Cranelift: Make heap_addr return calculated base + index + offset (#5231)

* Cranelift: Make `heap_addr` return calculated `base + index + offset`

Rather than return just the `base + index`.

(Note: I've chosen to use the nomenclature "index" for the dynamic operand and
"offset" for the static immediate.)

This move the addition of the `offset` into `heap_addr`, instead of leaving it
for the subsequent memory operation, so that we can Spectre-guard the full
address, and not allow speculative execution to read the first 4GiB of memory.

Before this commit, we were effectively doing

    load(spectre_guard(base + index) + offset)

Now we are effectively doing

    load(spectre_guard(base + index + offset))

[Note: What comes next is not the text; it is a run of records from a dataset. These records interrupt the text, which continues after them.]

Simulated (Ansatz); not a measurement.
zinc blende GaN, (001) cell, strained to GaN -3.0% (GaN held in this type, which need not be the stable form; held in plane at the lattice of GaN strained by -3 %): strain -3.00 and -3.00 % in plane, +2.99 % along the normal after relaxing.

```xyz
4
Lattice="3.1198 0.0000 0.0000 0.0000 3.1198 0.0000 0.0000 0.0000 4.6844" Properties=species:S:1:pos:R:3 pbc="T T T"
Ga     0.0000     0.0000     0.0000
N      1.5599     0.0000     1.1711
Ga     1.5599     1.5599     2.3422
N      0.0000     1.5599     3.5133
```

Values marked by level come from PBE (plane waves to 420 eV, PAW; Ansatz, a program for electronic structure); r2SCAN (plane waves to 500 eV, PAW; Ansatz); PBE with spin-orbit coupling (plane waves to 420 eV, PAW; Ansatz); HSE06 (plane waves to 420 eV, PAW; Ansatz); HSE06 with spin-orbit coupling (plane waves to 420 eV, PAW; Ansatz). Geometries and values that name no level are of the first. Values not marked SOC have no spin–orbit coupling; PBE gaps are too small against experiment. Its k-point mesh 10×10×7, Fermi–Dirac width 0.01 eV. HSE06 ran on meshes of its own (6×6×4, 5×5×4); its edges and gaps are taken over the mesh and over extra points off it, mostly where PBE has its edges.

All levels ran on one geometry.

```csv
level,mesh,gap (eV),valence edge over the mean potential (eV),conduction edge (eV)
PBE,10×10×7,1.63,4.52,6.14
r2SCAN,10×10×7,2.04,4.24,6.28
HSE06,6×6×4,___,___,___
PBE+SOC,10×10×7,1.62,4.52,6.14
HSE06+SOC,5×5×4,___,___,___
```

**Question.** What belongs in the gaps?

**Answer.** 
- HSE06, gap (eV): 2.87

Finally, this also corrects `heap_addr`'s documented semantics to say that it
returns an address that will trap on access if `index + offset + access_size` is
out of bounds for the given heap, rather than saying that the `heap_addr` itself
will trap. This matches the implemented behavior for static memories, and after
https://github.com/bytecodealliance/wasmtime/pull/5190 lands (which is blocked
on this commit) will also match the implemented behavior for dynamic memories.

* Update heap_addr docs

* Factor out `offset + size` to a helper

cranelift/interpreter/src/step.rs

@@ -119,10 +119,6 @@ where
             }
             // 32-bit
             InstructionData::UnaryIeee32 { imm, .. } => DataValue::from(imm),
-            InstructionData::HeapAddr { imm, .. } => {
-                let imm: u32 = imm.into();
-                DataValue::from(imm as i32) // Note the switch from unsigned to signed.
-            }
             InstructionData::Load { offset, .. }
             | InstructionData::Store { offset, .. }
             | InstructionData::StackLoad { offset, .. }
@@ -489,19 +485,27 @@ where
         Opcode::SymbolValue => unimplemented!("SymbolValue"),
         Opcode::TlsValue => unimplemented!("TlsValue"),
         Opcode::HeapAddr => {
-            if let InstructionData::HeapAddr { heap, .. } = inst {
+            if let InstructionData::HeapAddr {
+                heap,
+                offset: imm_offset,
+                size,
+                ..
+            } = inst
+            {
                 let addr_ty = inst_context.controlling_type().unwrap();
-                let offset = arg(0)?.into_int()? as u64;
-                let load_size = imm().into_int()? as u64;
+                let dyn_offset = arg(0)?.into_int()? as u64;
                 assign_or_memtrap({
                     AddressSize::try_from(addr_ty).and_then(|addr_size| {
                         // Attempt to build an address at the maximum possible offset
                         // for this load. If address generation fails we know it's out of bounds.
-                        let bound_offset = (offset + load_size).saturating_sub(1);
+                        let bound_offset =
+                            (dyn_offset + u64::from(u32::from(imm_offset)) + u64::from(size))
+                                .saturating_sub(1);
                         state.heap_address(addr_size, heap, bound_offset)?;
 
                         // Build the actual address
-                        let addr = state.heap_address(addr_size, heap, offset)?;
+                        let mut addr = state.heap_address(addr_size, heap, dyn_offset)?;
+                        addr.offset += u64::from(u32::from(imm_offset));
                         let dv = DataValue::try_from(addr)?;
                         Ok(dv.into())
                     })